EA: Humanities scholars have long understood the cultural significance of melodrama—from novels like Uncle Tom’s Cabin to silent films like Birth of a Nation to Hollywood action thrillers like Rambo—but neither humanities scholars nor social scientists have seriously addressed melodrama’s work within political processes. My book aims to work in both domains to show the importance of melodrama in foreign policy, formations of citizenship and subjectivity, and expansions of state power. I analyze concepts of freedom, sovereignty, and power through canonical and contemporary critical political theory, while placing them in dialogue with recent American Studies scholarship on empire and citizenship, and film and literary analyses of melodrama and affect. I also use melodrama to make a larger claim that cultural genres condition our political action.
J: What is your next project?
EA: My next book project, Ugly Freedoms, aims to answer the question posed at the end of Orgies of Feeling: How do people imagine and practice freedom in ways that do not draw from a model of sovereign and violent power? This book contends that contemporary western definitions of freedom, including free choice, individual mastery, and sovereignty, exacerbate rather than overcome conditions of oppression to produce ugly and terrifying experiences of domination and war. Yet it also argues that practices of freedom can be found in “ugly” situations that would seem to be freedom’s opposite from the perspective of sovereignty: namely, dependence, domination, and failure. While these conditions might be experienced as constraining, despairing, or horrific, they can also nourish collective agency, world-making, and unexpected mobility.

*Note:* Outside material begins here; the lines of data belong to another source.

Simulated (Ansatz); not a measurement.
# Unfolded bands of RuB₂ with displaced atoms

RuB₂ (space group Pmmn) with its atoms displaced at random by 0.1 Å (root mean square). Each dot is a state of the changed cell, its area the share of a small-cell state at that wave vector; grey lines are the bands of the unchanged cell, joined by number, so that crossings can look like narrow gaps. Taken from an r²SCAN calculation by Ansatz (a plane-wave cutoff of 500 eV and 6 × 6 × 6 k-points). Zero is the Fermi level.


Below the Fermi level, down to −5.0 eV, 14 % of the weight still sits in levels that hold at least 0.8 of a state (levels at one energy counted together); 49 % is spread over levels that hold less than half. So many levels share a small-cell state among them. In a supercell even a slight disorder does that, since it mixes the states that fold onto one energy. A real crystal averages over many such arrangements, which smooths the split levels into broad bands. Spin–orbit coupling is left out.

Ugly Freedoms thus refers both to the impoverished concepts that often delimit the understanding of freedom in our neoliberal era, and to the ways that nonsovereign conditions otherwise deemed terrifying and disgusting might also give rise to new practices of freedom. It will draw on Hollywood film depictions of black slavery, the genre of horror (surprisingly found in liberal theories of imperialism), and international relations studies of failed states, among its studies of ugly freedom.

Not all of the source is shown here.